WhiteSet#

The WhiteSet class manages whitelisted records for quality control operations. It allows specific observations (identified by station name, observation type, and/or timestamp) to be excluded from outlier detection during QC checks. Whitelisted records participate in all QC calculations but are not flagged as outliers in the final results.

A regular user interacts with WhiteSet instances when calling QC methods on Dataset and Station classes, providing fine-grained control over which records should be protected from being flagged as outliers.

Important

In practice, users only create WhiteSet instances to pass them as parameters to QC methods. A user does generally not need to interact with this class through its methods.

Constructor#

WhiteSet([white_records])

Whitelist container for multiple stations and observation types.

Methods#

A summary of all methods in the WhiteSet class.

WhiteSet.get_info([printout])

Retrieve and optionally print detailed information about the WhiteSet.

WhiteSet.create_sensorwhitelist(stationname, ...)
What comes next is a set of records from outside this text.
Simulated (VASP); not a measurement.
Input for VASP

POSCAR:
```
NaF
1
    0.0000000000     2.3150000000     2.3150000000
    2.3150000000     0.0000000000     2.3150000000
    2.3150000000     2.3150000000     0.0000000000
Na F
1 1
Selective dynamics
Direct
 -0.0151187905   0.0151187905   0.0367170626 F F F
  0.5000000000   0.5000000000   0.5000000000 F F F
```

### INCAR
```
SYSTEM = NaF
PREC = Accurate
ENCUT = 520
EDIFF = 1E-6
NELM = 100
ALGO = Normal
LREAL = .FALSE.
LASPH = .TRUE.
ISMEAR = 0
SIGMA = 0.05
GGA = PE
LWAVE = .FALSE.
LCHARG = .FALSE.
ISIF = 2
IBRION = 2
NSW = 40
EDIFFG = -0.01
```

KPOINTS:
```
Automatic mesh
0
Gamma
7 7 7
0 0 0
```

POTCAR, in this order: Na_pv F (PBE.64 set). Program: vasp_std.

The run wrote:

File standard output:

Create a sensor-specific whitelist for a station and observation type.

Index Structure#

The white_records index can have one or more of the following levels:

  • name: Station identifier (matches the station name)

  • obstype: Observation type (e.g., ‘temp’, ‘humidity’)

  • datetime: Specific timestamps to whitelist

If the ‘datetime’ level is absent, all timestamps for matching station/obstype combinations are whitelisted.

Timezone Handling#

Important

When the white_records index contains a ‘datetime’ level, timestamps are automatically handled during WhiteSet initialization:

  • Timezone-aware timestamps are converted to UTC

  • Timezone-naive timestamps are localized to UTC (with a warning)

It is strongly recommended to provide timezone-aware timestamps to avoid ambiguity and ensure correct matching during quality control operations.

Examples#

Create a WhiteSet with datetime-only whitelisting:

import pandas as pd
import metobs_toolkit

# Whitelist specific timestamps across all stations
timestamps = pd.date_range('2022-09-01 00:00', periods=10, freq='1h', tz='UTC')
whiteset = metobs_toolkit.WhiteSet(
    pd.Index(timestamps, name='datetime')
)

# Use in QC check
dataset.gross_value_check(
    obstype='temp',
    lower_threshold=10.0,
    upper_threshold=25.0,
    whiteset=whiteset
)

Create a WhiteSet with station and datetime:

# Whitelist specific timestamps for specific stations
white_records = pd.MultiIndex.from_arrays([
    ['station1', 'station1', 'station2'],
    pd.to_datetime(['2022-09-01 12:00', '2022-09-01 13:00', '2022-09-01 14:00'])
], names=['name', 'datetime'])

whiteset = metobs_toolkit.WhiteSet(white_records)

dataset.persistence_check(
    obstype='temp',
    timewindow='2h',
    whiteset=whiteset
)

Create a WhiteSet with full specification:

# Whitelist specific records with all levels
white_records = pd.MultiIndex.from_arrays([
    ['station1', 'station1', 'station2'],
    ['temp', 'humidity', 'temp'],
    pd.to_datetime(['2022-09-01 12:00', '2022-09-01 13:00', '2022-09-01 14:00'])
], names=['name', 'obstype', 'datetime'])

whiteset = metobs_toolkit.WhiteSet(white_records)

Notes#

  • Whitelisted records participate in all QC calculations (e.g., mean, standard deviation in buddy checks) but are protected from being flagged as outliers.

  • An empty WhiteSet (default) means no records are whitelisted.

  • The WhiteSet is validated upon initialization to ensure it has the correct index structure.

  • When using WhiteSet with Dataset-level QC methods, the whitelist is automatically filtered for each station and observation type combination.